Investigate and optimize PostReceive worker performance bottlenecks based on instrumentation data
Part of Improve PostReceive Worker Performance to Meet ... (&19159)
Summary
Using data from enhanced instrumentation (see Add granular instrumentation to PostReceive wor... (#566545)), identify slowest components of the PostReceive
worker to achieve the 10‑second performance target.

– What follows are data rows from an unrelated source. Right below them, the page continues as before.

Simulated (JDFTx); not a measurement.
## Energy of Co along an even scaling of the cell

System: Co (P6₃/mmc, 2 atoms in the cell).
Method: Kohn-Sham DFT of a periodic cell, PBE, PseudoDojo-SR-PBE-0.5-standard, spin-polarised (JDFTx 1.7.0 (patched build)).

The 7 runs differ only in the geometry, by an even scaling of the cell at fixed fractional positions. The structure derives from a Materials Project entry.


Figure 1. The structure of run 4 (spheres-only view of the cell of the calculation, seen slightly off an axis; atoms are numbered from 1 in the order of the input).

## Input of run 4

Kibana: https://log.gprd.gitlab.net/app/r/s/Gd0Pq+
Problem
Based on initial analysis and the parent issue investigation, several performance bottlenecks have been identified:
-
Redis Cache Operations
- 35,566 repository cache calls that took 9.7 seconds
- Related to the Epic gitlab-org&17190 for cache optimization
-
Lock Contention
- Multiple PostReceive jobs competing for the same locks
- Particularly problematic with pull mirroring scenarios
-
Database Query Performance
- Transaction overhead and query optimization opportunities
- Potential N+1 query patterns
-
CPU-Intensive Operations
- Repository expiration logic
- Event processing overhead
Approach
- Analyze the results of instrumentation from Add granular instrumentation to PostReceive wor... (#566545)
- Analyze patterns and identify top bottlenecks
- Create issues to optimize each bottleneck
Acceptance Criteria
-
Performance analysis report based on instrumentation data -
Create issues for identified bottlenecks (ideally, with suggestions how to fix them)
Related Issues
- Related to: #553426
Edited by Vasilii Iakliushin